LIVE: Cate le Bon at Neuadd Ogwen

I’m not sure what we had planned first, a weekend visiting family and friends in Wales or taking the opportunity to watch the wonderful Cate le Bon in the small town of Bethesda while we were there.  Either way, the prospect of seeing the Welsh speaking Le Bon in a Welsh speaking town, off the back of a large American tour, seemed like too big of an opportunity to miss.

On arrival, our small posse quickly fell for the venue, Neuadd Ogwen. It had a great vibe – alternative, but relaxed. Posters informed me that in a couple of weeks, they’re hosting a small three-day festival, headlined by Múm, Gruff Rhys and Aldous Harding, three acts I hold in very high regard.  The genuinely lovely staff and acceptable local beer convinced me that this was a decent enough venue. I liked it here!

The support act for the evening, Grimm Grimm, came on to play a handful of songs.  A solo singer/guitarist who used loops and echoed effects to make beautiful textured shoegazing psychedelia.  Luscious layers of guitar and sampled noise partially buried his understated melodies, reminiscent of the work of Liz Harris’s Grouper. Ethereal opener ‘Tell the Truth’ was the high point here.

I had the privilege of seeing Le Bon in Hebden Bridge earlier in the year, stripped back to just piano, and accompanied by clarinet player Stephen Black (of Group Listening).  It was an intimate, overwhelmingly beautiful gig.  This time however, Le Bon came armed with a full band. The side standing Le Bon looked intensely into the crowd throughout the short evening.  She was quite a presence, rarely allowing herself to smile and break character.
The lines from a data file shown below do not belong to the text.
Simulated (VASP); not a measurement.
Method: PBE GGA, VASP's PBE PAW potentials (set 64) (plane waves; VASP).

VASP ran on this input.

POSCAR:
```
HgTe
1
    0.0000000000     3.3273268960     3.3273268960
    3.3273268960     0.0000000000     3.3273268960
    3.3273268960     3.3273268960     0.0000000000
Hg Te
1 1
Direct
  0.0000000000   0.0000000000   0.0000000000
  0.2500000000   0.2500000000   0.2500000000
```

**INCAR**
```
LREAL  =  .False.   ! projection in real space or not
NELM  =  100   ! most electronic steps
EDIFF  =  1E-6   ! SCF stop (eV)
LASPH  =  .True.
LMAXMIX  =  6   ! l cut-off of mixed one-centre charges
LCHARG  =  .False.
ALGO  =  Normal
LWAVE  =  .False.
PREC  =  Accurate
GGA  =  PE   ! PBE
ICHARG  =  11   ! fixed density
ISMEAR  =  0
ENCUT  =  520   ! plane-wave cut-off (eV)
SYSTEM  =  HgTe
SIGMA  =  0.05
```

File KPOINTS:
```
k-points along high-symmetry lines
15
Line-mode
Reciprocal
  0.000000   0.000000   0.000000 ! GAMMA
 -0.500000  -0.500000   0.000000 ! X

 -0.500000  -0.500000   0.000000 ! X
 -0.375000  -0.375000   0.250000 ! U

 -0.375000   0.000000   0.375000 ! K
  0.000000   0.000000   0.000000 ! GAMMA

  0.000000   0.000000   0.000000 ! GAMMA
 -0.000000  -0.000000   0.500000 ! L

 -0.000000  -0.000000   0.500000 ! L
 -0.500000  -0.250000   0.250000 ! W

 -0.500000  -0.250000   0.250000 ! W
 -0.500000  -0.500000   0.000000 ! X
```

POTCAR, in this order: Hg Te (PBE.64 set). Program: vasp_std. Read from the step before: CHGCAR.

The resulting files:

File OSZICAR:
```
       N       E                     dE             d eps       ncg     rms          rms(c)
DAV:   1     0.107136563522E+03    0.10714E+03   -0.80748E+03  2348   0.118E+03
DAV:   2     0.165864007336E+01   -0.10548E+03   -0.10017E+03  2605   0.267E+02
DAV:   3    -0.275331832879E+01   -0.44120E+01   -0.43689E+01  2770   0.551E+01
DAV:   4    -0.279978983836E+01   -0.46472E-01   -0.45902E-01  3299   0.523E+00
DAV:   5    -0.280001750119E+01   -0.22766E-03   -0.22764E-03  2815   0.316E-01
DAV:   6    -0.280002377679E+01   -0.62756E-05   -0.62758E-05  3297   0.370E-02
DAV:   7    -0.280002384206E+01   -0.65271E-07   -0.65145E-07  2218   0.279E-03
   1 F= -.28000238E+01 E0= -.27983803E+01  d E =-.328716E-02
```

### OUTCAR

The band opened with the first three tracks from Reward. With the exception of four tracks (three from Crab Day and ‘I Just Wanna Be Good’ from Rockpool) it was a showcase of her new record, which was to be expected.

Although the whole set was captivating and the band played tightly and competently, for my money things started to get really strong at ‘Mother’s Mother’s Magazines’. The leading bassline nods to 80’s post-punk and is so funky on the track that I religiously expect Pere Ubu’s David Thomas to start wailing over it rather than Le Bon when I hear it.  This theme continued with the jagged sax and conflicting guitars as they started playfully duelling with the percussion which as an outro makes up a good half of the song. It was a joy to watch live. The experimental, angular art punk vibes continued in ‘Magnificent Gestures’ and, by this time, the gig was in full swing.

The issues with Le Bon’s set wasn’t the songs she and her bandmates played.  If anything, it was the feeling that it was somewhat rushed and impersonal.  Ever felt that the gig you’re at is just another stop on the factory line for the artist? Interaction was almost non-existent.  It’s not that one would necessarily ask for Le Bon to spend most of her stage time whimsically telling stories rather than actually singing her songs (a performance model chosen by follow welsh singer Gruff Rhys who often does little else, although in that case it is more than welcomed due to his wonderful talent in doing so) .  It is just that it is sometimes important for a connection to be made.

Crab Day’s ‘What’s Not Mine’ is perfect as a closing song with its lengthy outro and upbeat pounding rhythm, leaving the audience in perfect spirits for encore. The said encore unfortunately lasted just one song, ‘Meet the Man’, bringing the entirety of the concerts clock count to an hour.  Le Bon exited the stage while members of the band continued to play the finale of their pieces, which was a fairly cool exit but taking in to account the short concert time, you were left wondering whether Le Bon experienced some difficulties, prompting an abrupt ending.  Despite some of these issues, Le Bon was able to masterfully deliver her beautiful, melancholy, and complex songs with feeling and skill, and the songs were ultimately enough.